Groups
Understand the relationship between groups and roles.
Overview
A group is an entity that represents a collection of principals. Groups enable you to manage the access rights and permissions assigned to those principals.
Intelligent Risk Platform access rights and permissions are granted to groups rather than to principals (user accounts or API keys). Principals gain access to protected resources and permission to perform operations as members of an authorized group.
Moody's recommends that you use distinct groups to manage access rights and permissions.
- An access rights-based group collects together principals that are members of the same team, but that have different roles and responsibilities. The group ensures the members of a team may share data amongst themselves (e.g. exposure sets).
- An permission-based group collects together principals that perform the same job role and have the same responsibilities within an organization. The group ensures that the principals are assigned the same permissions.

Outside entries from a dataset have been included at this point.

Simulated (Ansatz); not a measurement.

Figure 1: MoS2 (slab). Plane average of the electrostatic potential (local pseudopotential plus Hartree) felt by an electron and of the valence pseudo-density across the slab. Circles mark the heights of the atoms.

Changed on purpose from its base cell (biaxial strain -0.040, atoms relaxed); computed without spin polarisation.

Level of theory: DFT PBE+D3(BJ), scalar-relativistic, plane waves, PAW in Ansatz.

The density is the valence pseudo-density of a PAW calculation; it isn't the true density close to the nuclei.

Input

Tenant administrators may create groups, assign roles to groups, and assign principals to groups in the Admin Center. Tenants may also manage groups and assign principals to groups via federated SSO with an Identity Provider. For detailed information about Intelligent Risk Platform groups, roles, and federated SSO configuration, see the Intelligent Risk Platform Administrator Guide.
Access rights-based groups
An access rights-based group collects together principals that are members of the same team, but that have different roles and responsibilities. The group ensures the members of a team may share data amongst themselves (e.g. exposure sets).
Exposure set access rights
An exposure set is a collection of exposure data and related analysis results data that is managed by means of an access control list (ACL). The exposure set ACL specifies the principals that may access the data in that exposure set.
A principal is included in an exposure set ACL if it is a member of a group that has been granted access to that exposure set.
- A new exposure set is created whenever an EDM or RDM is uploaded or created. The exposure set is owned by the principal that uploaded or created the EDM or RDM.
- The owner of the exposure set may keep it private or share it with other groups. The owner may share the exposure set with any group that it belongs to. Members of groups with access rights to an exposure set may share that exposure set with other groups provided they have the appropriate role-based permissions.
- Groups with access rights to an exposure may access and perform operations on the data in that exposure set. The exposure set includes all data in the EDM and all analysis results based on those exposures.
- The Risk Modeler API enables client applications to grant or revoke group access to exposure sets using the Update exposure set operations.
For detailed information on exposure sets, see the Intelligent Risk Platform Administrator Guide.
Database resource access rights
The Data Bridge API supports group-level access controls for managed server instances and hosted databases.
A managed database resource is a server instance that is hosted on the tenant's Data Bridge. The tenant may restrict access to these resources on a group-by-group basis.
Client applications are included in the managed database resource ACL based on group membership:
- A managed database resource (server instance or database) is owned by one or more groups. A client application must be a member of a group that owns a particular resource to access that resource. The client application may perform operations granted to it based on its role.
- By default, a managed database resource is owned by the group that initially uploaded or created that managed database resource.
A client application that may access a server instance may define logins to that server instance. A login is a SQL Server login that enables a principal to log into and manage data in a server instance in the tenant's Data Bridge cluster. To learn more, see Manage Logins.
Permission-based groups
Moody's recommends that you use distinct groups to manage access rights and permissions.
An permission-based group collects together principals that perform the same job role and have the same responsibilities within an organization. The group ensures that the principals are assigned the same permissions.